Nagios Interface Revisited

Anthony Brock Anthony_Brock at ous.edu
Wed Sep 8 23:47:21 CEST 2004


>>> Sean Dilda <agrajag at dragaera.net> 09/08/04 10:33AM >>>
On Wed, 2004-09-08 at 05:32, Anton Krall wrote:
>> Guys.
>>  
>> I was thinking, would this work: if you make a copy of the html pages for
>> nagios and strip out the links and options you dont want your users to see,
>> out them on another web directory, would it work for them? would this make a
>> oogd end user interface without having to recode anything and without having
>> to worry on them trying to click on something they dont need to or having to
>> use another auth system?
> 
> Security through obscurity is never a good idea.  Even if the links
> weren't there, they could still craft a URL to see it.  Is there some
> reason you can't configure the standard CGI permissions in cgi.cfg and
> get that to work for you?
> 
> If this is a case where users will yell at you if a link tells them
> 'permission denied' after clicking on it, that's a completely different
> story.  But you'll have to hack the cgi's to get that to work.
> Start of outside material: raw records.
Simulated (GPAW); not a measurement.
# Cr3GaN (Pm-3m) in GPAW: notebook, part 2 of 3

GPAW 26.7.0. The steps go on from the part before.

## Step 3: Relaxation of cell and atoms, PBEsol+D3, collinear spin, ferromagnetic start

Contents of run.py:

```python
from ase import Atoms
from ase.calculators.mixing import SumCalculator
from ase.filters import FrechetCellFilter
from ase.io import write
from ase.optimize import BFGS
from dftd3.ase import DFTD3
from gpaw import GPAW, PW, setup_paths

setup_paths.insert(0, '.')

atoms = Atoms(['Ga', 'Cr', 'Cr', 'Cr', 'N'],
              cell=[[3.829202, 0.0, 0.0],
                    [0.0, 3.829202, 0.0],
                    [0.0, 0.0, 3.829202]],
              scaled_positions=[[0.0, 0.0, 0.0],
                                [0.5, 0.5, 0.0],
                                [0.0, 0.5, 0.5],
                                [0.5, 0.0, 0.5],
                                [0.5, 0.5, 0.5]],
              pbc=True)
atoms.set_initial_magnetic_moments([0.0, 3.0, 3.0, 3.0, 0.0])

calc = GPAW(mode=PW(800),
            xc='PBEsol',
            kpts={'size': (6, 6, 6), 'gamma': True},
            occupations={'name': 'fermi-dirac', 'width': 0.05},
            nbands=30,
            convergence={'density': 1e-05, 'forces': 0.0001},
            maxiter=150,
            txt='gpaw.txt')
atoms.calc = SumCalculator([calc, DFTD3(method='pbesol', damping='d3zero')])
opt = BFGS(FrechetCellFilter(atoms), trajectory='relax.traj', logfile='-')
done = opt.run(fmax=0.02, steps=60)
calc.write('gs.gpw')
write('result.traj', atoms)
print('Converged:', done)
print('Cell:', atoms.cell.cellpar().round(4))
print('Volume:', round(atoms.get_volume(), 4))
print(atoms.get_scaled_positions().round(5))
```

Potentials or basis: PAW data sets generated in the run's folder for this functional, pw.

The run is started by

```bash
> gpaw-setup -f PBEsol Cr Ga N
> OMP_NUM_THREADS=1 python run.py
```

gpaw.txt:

Actually, we're doing something very similar to Anton's suggestion. While it is possible for someone to craft the correct URL, we've modified our Apache configuration to deny access to specific CGI scripts except for members of a "maintainer" group. We then specified this group as having permissions to the full pages and cgi-scripts. All other users are allowed access to the restrictive pages with a limited number of cgi-scripts. Next, we built a "cgi.cfg" file specifically for the guest pages (this file refers to our "normal" installation for non-cgi configuration directives). The final key to getting it all working was to built a "guest" version of Nagios cgi-scripts with the appropriate URL's (you don't need anything from this build besides the cgi-scripts).

Overall, it's quite the pain to setup. However, with a little scripting for the rare change to our "maintainer" users, it hasn't been hard to maintain. The biggest pain is documenting the exact configuration command for the "guest" cgi scripts when upgrading Nagios versions.

However, this is a pure hack. Put simply, we needed users that could see a set of services and hosts, but would couldn't change anything. Also, we were fortunately since required functionality was very limited and happened to fall cleanly between the different cgi scripts. As it stands, our read-only users have a more functionality than would be ideal, but not enough to be of concern.